The Best Seat Is Taken

27. 11. 2019 – 31. 1. 2020

A4 – zero space, Bratislava

Curated by Gabriela Gažová

Somewhere between important chairs and collapsing structures, between hierarchy and anarchy, an individual and a crowd, isolation and enochlophobia, Gabriela Zigová finds her photographic scenes and performative interventions. The exhibition The Best Seat Is Taken examines the relationship between two distinctive lines of Zigová’s body of work – the forms and doubts of various structures and (impersonal) fascination by human bodies as the actors of specific social situations.

Zigová’s significant minimalist video work CHe(a)r deals with the meaning of a chair as a symbol of social and power status. In her video-performance the author conquers the physical limitations of her own body and the balance of the chair itself – a chair that in various spaces takes on (or supports) various functions and positions. Reaching the highest position (of the chair and/or the hierarchical structure) is sometimes impossible, staying at the peak is unsustainable. The institutional / power position of the chair in the spaces of A4 – space for contemporary culture is polymorphic – it sometimes belongs to the viewers as well as the performing artists, the director, part-time workers, cleaners.

In contrast with Zigová’s systematic performative work with structures and positions personified in the objects of chairs is the photographic series titled The Best Seat is Taken. In the exhibited selection of photographs snapshots of previously not exposed series George’s, Sink the Pink, I didn’t like the DJ are meeting – although not connected geographically or in time. Despite working with coincidence, intuition and spontaneous, almost gestural documenting of the surroundings the author physically occupies, Zigová’s snapshots throughout the series reference her current topic of examining crowds and anonymous individuals in the contexts of structured social situations. The search for one’s place, best spot, view, position and inclusion in a seemingly non-hierarchical environments of crowds (jams, carnivals, club nights) is full of inner orders and relations even without the chairs and proclaimed rules.

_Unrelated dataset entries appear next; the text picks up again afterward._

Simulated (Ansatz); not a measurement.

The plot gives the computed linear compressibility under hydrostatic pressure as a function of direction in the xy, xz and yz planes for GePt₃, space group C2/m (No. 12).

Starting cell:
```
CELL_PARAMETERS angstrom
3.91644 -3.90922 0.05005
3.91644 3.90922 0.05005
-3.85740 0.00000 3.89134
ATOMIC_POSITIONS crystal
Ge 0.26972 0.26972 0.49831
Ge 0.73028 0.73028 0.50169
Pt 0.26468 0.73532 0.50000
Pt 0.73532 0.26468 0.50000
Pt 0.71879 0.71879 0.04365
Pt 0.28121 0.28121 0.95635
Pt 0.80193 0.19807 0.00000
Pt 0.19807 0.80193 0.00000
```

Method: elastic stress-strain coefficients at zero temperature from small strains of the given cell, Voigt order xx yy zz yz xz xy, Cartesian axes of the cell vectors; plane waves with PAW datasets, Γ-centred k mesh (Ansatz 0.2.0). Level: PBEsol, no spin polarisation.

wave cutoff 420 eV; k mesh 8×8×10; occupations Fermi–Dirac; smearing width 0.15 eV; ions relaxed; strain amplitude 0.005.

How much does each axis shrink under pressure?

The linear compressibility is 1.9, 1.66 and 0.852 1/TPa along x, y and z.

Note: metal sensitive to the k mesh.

The snapshot photographs follow the natural behavior of their anonymous actors in situations that are lacking the predetermined (seating) order. The author intuitively and non-descriptively captures the familiar social situations of landing in a mass of people through the fragmentarity of the shots and anonymization of its actors (in spite of them often being Zigova’s close friends). Fragments of bodies and clothing create abstract colorful surfaces that non-narratively evoke the feeling of uncomplicated yet nonhierarchical disorder. The expressive photographs documenting Zigová’s performance Vicious Circle bring movement and repeated attempts to keep balance in the crowd – outside the restrictive structures and furniture.